Tuesday, June 30, 2009

Municipalities, telco coops essential players in fiber to premises deployment

Verizon issued a news release Monday pointing to a study commissioned by the Fiber to the Home Council suggesting that once the U.S. housing market begins to thaw, homebuyers will be hot for fiber. Or as another study issued last November by Google described them, "Homes with Tails."

As the only telco committed to a full fiber to the premises strategy for both brownfields and greenfields with its FiOS product, Verizon clearly has an interest in promoting the concept. The problem is Verizon like other big telcos as well as cable companies have segmented their markets such that locales where fiber would be most the desirable real estate amenity -- such as those that are home to exurban and semi-rural telecommuters and small businesses -- are least likely to see it. The only way these places can expect to get fiber to the premises in the foreseeable future is to start municipal fiber projects and fiber telecommunications cooperatives.
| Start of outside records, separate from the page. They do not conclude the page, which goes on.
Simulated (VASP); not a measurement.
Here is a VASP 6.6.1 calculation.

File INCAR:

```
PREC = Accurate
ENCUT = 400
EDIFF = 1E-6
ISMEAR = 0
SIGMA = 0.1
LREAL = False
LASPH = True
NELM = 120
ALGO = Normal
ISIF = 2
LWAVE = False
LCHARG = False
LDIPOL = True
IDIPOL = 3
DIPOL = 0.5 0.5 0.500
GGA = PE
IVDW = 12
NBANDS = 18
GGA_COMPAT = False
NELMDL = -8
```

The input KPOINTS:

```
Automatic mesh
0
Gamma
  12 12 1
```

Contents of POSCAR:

Both types of entities are also good candidates for some of the $7.2 billion in broadband infrastructure subsidies contained in the American Recovery and Reinvestment Act signed into law in February as well as likely follow on funding promised by the Obama administration.

Cableco's wireless rollout targets urban mobile market -- not wireline coverage gaps

Here's a CNET article on Comcast's addition of wireless "High-Speed 2go” Internet service. The rollout shows that the nation's biggest cable company sees this offering as a mobile adjunct to its existing premises oriented wireline services -- and not a means to fill in gaps where its cable network isn't fully deployed.

Sunday, June 28, 2009

Telco wireless broadband's role is mobile, not premises solution

Here's a great article that ran a couple of days ago at App-Rising putting wireless broadband into proper perspective. Namely that its primary role is to serve as a mobile form of connectivity. Technologically when it comes to delivering bandwidth, it currently cannot come close to competing with wireline and particularly fiber optic for premises service.

The article also links to recent household survey results showing that mobile broadband is viewed more as a luxury whereas premises broadband as a necessity with few willing to cut the cord but far more willing to forgo mobile broadband to save money.

Finally, the piece points up where the real inadequacies lie in the U.S. telecommunications: its wireline infrastructure. These inadequacies have themselves hampered mobile broadband services such as those offered with the iPhone that become saturated due to insufficient wireline backhaul capacity.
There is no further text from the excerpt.